Intelsat IPO Unable to Cure Long Term Problems
Intelsat went forward with a long-awaited initial public offering in April dominated by defiant market conditions and challenges arising from the company’s own debt-laden capital structure. The Intelsat IPO went effective on April 18, with the company having reduced the offering price to $18 per common share on an offering of 19.3 million shares – about 19 percent of the company – raising $347.8 million and netting around $328.8 million after fees and expenses. The IPO therefore valued Intelsat at approximately $1.85 billion.
The company also sold 3 million non-voting preferred shares at $50 per share for an additional $150 million, netting $142.9 million. The preferred shares have a $50 liquidation preference and pay interest at 5.75 percent until May 1, 2016, when they automatically convert to common shares. The combined IPO brought the total net capital rise to nearly $471.7 million, with about 9 percent going to underwriters, accountants, lawyers and other advisors. The IPO was expected to close by the end of April and the company has announced that it intends to use substantially all the proceeds to retire existing indebtedness.

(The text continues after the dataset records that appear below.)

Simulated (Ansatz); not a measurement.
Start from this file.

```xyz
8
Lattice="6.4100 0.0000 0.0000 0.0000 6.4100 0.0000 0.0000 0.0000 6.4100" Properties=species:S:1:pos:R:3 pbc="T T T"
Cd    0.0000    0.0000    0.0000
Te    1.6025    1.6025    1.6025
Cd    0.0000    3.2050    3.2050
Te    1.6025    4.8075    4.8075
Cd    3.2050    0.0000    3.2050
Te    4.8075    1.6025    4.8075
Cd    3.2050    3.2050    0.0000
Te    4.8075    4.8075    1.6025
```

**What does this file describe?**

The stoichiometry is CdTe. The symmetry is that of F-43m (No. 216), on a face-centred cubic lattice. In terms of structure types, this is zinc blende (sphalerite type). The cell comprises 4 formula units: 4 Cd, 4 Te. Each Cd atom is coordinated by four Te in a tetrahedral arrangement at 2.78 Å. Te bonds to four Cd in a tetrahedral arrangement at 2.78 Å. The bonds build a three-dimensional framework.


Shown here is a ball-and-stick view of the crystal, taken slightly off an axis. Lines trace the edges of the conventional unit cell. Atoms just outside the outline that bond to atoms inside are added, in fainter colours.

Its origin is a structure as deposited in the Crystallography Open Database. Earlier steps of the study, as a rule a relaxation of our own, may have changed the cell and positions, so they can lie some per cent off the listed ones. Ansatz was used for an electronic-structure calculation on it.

Intelsat’s private equity owners, led by BC Partners and Silver Lake Management, did not sell shares in the IPO. The private equity group acquired Intelsat in a 2008 buy-out from another private equity group in a deal that valued the company at about $5 billion. Prior to that, Intelsat had acquired PanAmSat, itself a company flipped a couple of times by private equity investors. Intelsat had originally planned an IPO of approximately $1.75 billion before reducing the intended capital raise to $750 million. The latest pre-effective suggestion was to sell 21.7 million shares at between $21 and $25 per share.
The levels of debt piled on Intelsat, however, make it all but impossible for the company to become profitable.
While Intelsat was unfortunate in the overall investor climate in which it went effective, given the terrorist attack in Boston two days before, concerns over China, North Korea and the dramatic drops in the value of gold and Apple, it is clear that Intelsat’s story did not resonate with investors, either. The company had very flat growth over the last few years (1 percent in the last year). In February, Intelsat reported a full year loss of $146.6 million on $2.61 billion in revenue and, as of March 31, it had $15.8 billion in long-term debt, the annual interest on which is approximately $1 billion. For a company that is already the largest player in a mature market, with one principal competitor, two major regional competitors and a number of minor regional competitors, it is a difficult story to tell.
None of this means that Intelsat has a bad business, that it is badly run or is deficient in a host of other ways. But the FSS market, long a mature, stable market with extremely high barriers to entry, long-term customer contracts and recurring, steady revenue streams (the very features that attracted private equity in the first place), has gone from a steady, if unspectacular, growth story to a flat growth story in the years of financial crisis. Growth in the 8 to 9 percent range five or six years ago was never going to excite early stage investors, but it was sufficient to service ordinary levels of private equity debt and provide private equity investors with the expectation of an exit event in five to seven years’ time. The levels of debt piled on Intelsat, however, make it all but impossible for the company to become profitable, given its status as already the largest player in a mature market. For a long time, the IPO was assumed to be the eventual magic exit from the debt load, but with a new valuation lower than annual revenues and a debt burden eight times that valuation, it is clear that the public market did not want to be the person left standing when the music stopped; the IPO was not the solution. The only possibility now would seem to be a restructuring, perhaps in the course of an acquisition. If not, Intelsat will go on operating and paying 40 percent of its revenues in interest.